We always take a close look at any tribunal decisions regarding R&D claims to draw insights. Three have been completed recently with HMRC successful in two and the company concerned in another.
Soapbox Communications Limited v HMRC
This one was not particularly related to any part of the R&D specific legislation. The validity of the notice of enquiry into two amended returns was challenged. I am not going to spend a lot of time on this it appears to be an odd issue to take to tribunal. The document was sent to the companies registered address. The argument appears to be about how it was addressed. The decision was in favour of HMRC in that respect. I don't have the full facts but it appears to be a debate around a technicality.

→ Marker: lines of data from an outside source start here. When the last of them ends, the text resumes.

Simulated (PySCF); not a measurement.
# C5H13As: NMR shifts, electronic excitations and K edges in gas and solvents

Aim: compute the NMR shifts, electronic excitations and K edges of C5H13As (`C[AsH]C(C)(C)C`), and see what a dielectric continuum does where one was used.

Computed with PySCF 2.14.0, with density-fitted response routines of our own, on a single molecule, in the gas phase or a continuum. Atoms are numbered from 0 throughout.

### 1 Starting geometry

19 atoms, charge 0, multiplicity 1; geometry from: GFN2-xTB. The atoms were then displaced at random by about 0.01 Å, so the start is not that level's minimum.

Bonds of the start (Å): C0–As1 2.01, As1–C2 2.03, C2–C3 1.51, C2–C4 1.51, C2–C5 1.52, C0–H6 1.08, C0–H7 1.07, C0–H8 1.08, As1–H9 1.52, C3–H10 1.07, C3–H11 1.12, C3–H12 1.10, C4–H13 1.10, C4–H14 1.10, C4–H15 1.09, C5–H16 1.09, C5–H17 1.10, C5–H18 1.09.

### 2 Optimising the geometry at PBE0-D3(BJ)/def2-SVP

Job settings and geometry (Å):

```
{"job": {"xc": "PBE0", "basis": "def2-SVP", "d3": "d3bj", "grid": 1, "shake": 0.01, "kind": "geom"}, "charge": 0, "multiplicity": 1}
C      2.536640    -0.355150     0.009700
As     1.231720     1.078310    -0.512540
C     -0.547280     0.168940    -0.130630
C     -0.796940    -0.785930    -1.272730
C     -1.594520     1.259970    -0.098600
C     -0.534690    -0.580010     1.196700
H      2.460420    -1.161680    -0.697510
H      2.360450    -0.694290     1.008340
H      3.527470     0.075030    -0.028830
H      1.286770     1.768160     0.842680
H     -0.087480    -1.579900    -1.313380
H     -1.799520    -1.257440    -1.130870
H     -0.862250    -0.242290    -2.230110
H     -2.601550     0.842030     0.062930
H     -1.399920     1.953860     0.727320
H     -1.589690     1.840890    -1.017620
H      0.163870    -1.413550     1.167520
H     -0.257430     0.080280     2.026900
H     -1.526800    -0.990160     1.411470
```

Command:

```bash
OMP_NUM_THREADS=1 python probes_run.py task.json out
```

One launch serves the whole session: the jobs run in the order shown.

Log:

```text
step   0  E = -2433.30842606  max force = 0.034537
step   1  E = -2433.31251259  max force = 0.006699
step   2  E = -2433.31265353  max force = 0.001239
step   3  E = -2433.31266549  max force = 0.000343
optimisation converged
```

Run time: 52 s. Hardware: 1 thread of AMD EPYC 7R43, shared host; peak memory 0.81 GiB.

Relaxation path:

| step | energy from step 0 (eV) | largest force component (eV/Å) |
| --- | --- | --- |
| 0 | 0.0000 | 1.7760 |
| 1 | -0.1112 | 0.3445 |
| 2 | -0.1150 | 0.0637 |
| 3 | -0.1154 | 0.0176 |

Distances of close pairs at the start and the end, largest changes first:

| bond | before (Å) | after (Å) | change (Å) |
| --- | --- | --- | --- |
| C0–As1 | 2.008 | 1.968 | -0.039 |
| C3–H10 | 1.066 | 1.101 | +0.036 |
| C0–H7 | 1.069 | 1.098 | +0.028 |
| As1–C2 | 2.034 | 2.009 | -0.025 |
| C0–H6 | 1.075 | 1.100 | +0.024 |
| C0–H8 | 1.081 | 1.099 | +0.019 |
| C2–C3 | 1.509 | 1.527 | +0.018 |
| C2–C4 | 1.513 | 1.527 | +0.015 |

Dnae Group Holdings Limited v HMRC
This one was interesting in the respect that the appellant won. It is a very unequal contest in terms of resources for any company to take on HMRC at tribunal. HMRC tend to be successful for a number of reasons. Quite often the appellant comes across as not being particularly competent or even engaged in winning the tribunal based solely on the written details. It is understandable that HMRC win in those circumstances. Even if the case is stronger and better presented judges tend to often default to HMRC's authority in the subject area. Judgments are often not even consistent across different tribunals so a degree of subjectivity exists.
The substance of this decision is around an assessment of the status of a company in terms of size; is the company a Small and Medium Sized Enterprise (SME) able to claim under the SME scheme or a Large Company. The large company scheme is less generous and worth roughly one third or half an SME claim depending on the tax position. In this respect status matters financially. Further, the Large Company scheme (replaced now by RDEC) has different subcontractor rules which means subcontracted R&D to other companies cannot be claimed. This again can significantly impact the financial benefit from a claim. A good starting point for the details that must be considered in assessing SME status is the flow chart found here:
HMRC argued that the company was a Large company, that an investor was not a “venture capital company”, therefore in terms of this claim a claim could only be made under the Large Company Scheme (This covered 2010 & 2011 year ends so RDEC did not exist then. The claim was old Large Company scheme which was less generous than RDEC). The appellant argued the contrary and won. The appeal was allowed. This area of the R&D scheme is heavily linked to EU state aid laws and the debate was in this area. The debate was about the difference between a strategic investment to aid a group of companies and an opportunistic one e.g. purely an investment to make money. It was decided this was the latter. This is a very complex area and often suffers from the fact that you often reach a point where terminology is used that is not precisely defined.
Grazer Learning Limited v HMRC
When covering the DNAE Group Holdings case I talked about the power imbalance between HMRC and appellants. You need a strong case, well argued, supported by both documents and testimony. Like any legal case! It appears here that a case could not be made to tip the balance of probabilities in its favour. It appears that the “competent professional” working on the project had not given evidence in the initial HMRC enquiry. I would consider it impossible to get through any HMRC R&D enquiry on qualification without such a contribution. This is basic stuff. Personally, if I cannot gain access to the technical professionals, the people doing the R&D, when preparing a claim or answering HMRC questions I walk away from a claim as I cannot gather evidence it exists. An attempt was made to introduce such evidence at the tribunal stage but the judge ruled as it had not been introduced at the enquiry stage it could not now be introduced.
The result was the following judgment; “claim for research and development tax credit – whether the activity in respect of which the expenditure was incurred qualified as research and development in accordance with the terms of the guidelines published by the Department for Business, Innovation and Skills – no, because the Appellant had failed to establish on the balance of probabilities that the activity involved a project seeking to achieve a technological advance through the resolution of a technological uncertainty – appeal dismissed”
We don't know if the company was doing qualifying R&D or not. All we do know is that they did not make the case they were when HMRC made enquiries based on the written judgment. Honestly, if you are a company facing an HMRC enquiry on any issue I would suggest giving it 100% is the best approach. R&D claims do require work, and conviction from all involved to be successful.